Countries bordering the Persian Gulf – Saudi Arabia, Kuwait, Oman (an Iran ally) on one side and Iran on the opposite side – contribute heavily to the movement of petroleum products in and out of the Persian Gulf.
The Strait of Hormuz provides the only passage from the Persian Gulf to the open ocean and is one of the world’s most important chokepoint. The strait is 167 km. long with a width varying from 96 to the narrowest of 37 km. One-third of the world’s LPG (liquefied petroleum gas) and 20% of total oil consumption passes through the strait. It is the country of Iran straddling on the narrowest opening on one side and its ally, the country of Oman on the opposite side, hence both have the tactical advantage of harassing oil and gas tankers.
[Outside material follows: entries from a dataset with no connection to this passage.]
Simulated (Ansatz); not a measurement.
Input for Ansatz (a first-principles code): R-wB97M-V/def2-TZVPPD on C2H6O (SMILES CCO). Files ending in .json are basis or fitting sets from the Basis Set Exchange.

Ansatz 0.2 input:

It is a common practice for oil tanker owners to register its vessels in other countries. The ships will, therefore, carry the flag of the country where it was registered. It benefits both the owner because of added protection/world influence and the country because of taxes.
Last week, a Swedish owned oil tanker flying a British flag, the Stena Imperio, was detained by the Iranian Revolutionary guards while traversing the narrow point in the Hormuz Strait. A British warship, the HMS Montrose tried to intervene. Still, the Iranian speed boats towed Stena Imperio towards the Iranian port of Bandar Abbas. As usual, 90 percent of all international ships have many Filipino crew and we are lucky that the Stena Imperio only has one, but even then, this will still be a problem for our Foreign Affairs department.
The very dangerous chessboard game between the U.S.-led coalition versus Iran will continue and it is the world oil tanker business, hence the world petroleum industry, that will be most affected. History of oil prices shows that just a slight upheaval in the world’s petroleum industry always results in a sudden spike in oil prices worldwide and it is us, the oil starved and importing countries, which suffer the most. It is just like if the world oil industry has a simple cough, the Philippine energy sector suffers severe pneumonia!
In view of this, we cannot overemphasize the urgent need to start NOW the oil and gas exploitation in the Recto Bank. There is tremendous crude oil deposit aside from liquified natural gas (LNG) at Recto Bank, triple that of Malampaya where the gas deposit will be exhausted in four years. We have to reduce the bleeding of P7.5 billion A DAY for the importation of crude and finish petroleum product if we want to lighten the economic sufferings of our people.
In the recent SONA of Pres. Duterte, he reiterated our ownership of the Recto Bank but is still hesitant to order a full swing exploration and drilling work for the reason that it might result in a war with China. This is a very stupid and simplistic theory which any expert on international law and relations like Supreme Court Justice Carpio will debunk.
Bullying by China has its limits because it cannot afford to be a pariah in the international community. It knows that it can be sanctioned like Iran and that will cripple its export economy, hence will exact a heavy toll on its nearly 2 billion people. China is wiser than the ideology-driven and radicalized Iran and therefore we should call the bluff of China by starting drilling at Recto Bank NOW.